Shigeki Terashi, executive vice president of Toyota Motor Corp., speaks at a press conference in Tokyo on June 7, 2019. (Kyodo)

TOKYO (Kyodo) -- Toyota Motor Corp. said Friday it would move up its target to achieve annual global sales of 5.5 million units of electric and other eco-friendly vehicles by five years to 2025 while seeking to tie up with Chinese firms to enhance the supply of batteries.

"Demand for electric vehicles has grown stronger than we had projected earlier amid tougher emissions regulations (seen around the world)," Executive Vice President Shigeki Terashi told a press conference in Tokyo as the company seeks to roll out its first EV models in China in 2020.

Toyota said in late 2017 that it would aim for electrified vehicles to account for more than half its global sales by around 2030 -- or about 5.5 million units, including 1 million EVs and vehicles using fuel cell technology, which converts hydrogen and oxygen into electricity.

But the Japanese auto giant said the goal can now likely be achieved roughly five years earlier than expected, citing robust sales estimates in China buoyed by government subsidies for EV purchases.

As the company seeks to expand sales of electrified vehicles, Toyota also said it had begun partnership talks with major Chinese automobile battery makers -- Contemporary Amperex Technology Co. and BYD Co. -- as well as Japanese battery supplier GS Yuasa Corp.

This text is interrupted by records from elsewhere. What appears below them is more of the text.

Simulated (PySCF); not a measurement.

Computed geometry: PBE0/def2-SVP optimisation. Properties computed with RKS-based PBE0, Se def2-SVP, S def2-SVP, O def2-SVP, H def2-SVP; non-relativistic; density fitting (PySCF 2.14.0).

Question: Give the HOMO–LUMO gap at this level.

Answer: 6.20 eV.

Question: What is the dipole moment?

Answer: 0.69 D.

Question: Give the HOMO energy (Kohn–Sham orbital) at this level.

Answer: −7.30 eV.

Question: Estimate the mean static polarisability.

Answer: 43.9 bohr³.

At a time when the auto industry is facing an increasing need for technical innovation, Toyota is forming partnerships with other companies, such as Japanese electronics maker Panasonic Corp. for the development and production of batteries for its EVs.

Toyota will start selling its first EV in Japan next year, which will be a two-seater car amid growing demand from elderly people for smaller vehicles, according to Terashi.

For the global market, the automaker plans to introduce more than 10 types of EVs, including sedans and sport-utility vehicles, by the mid-2020s.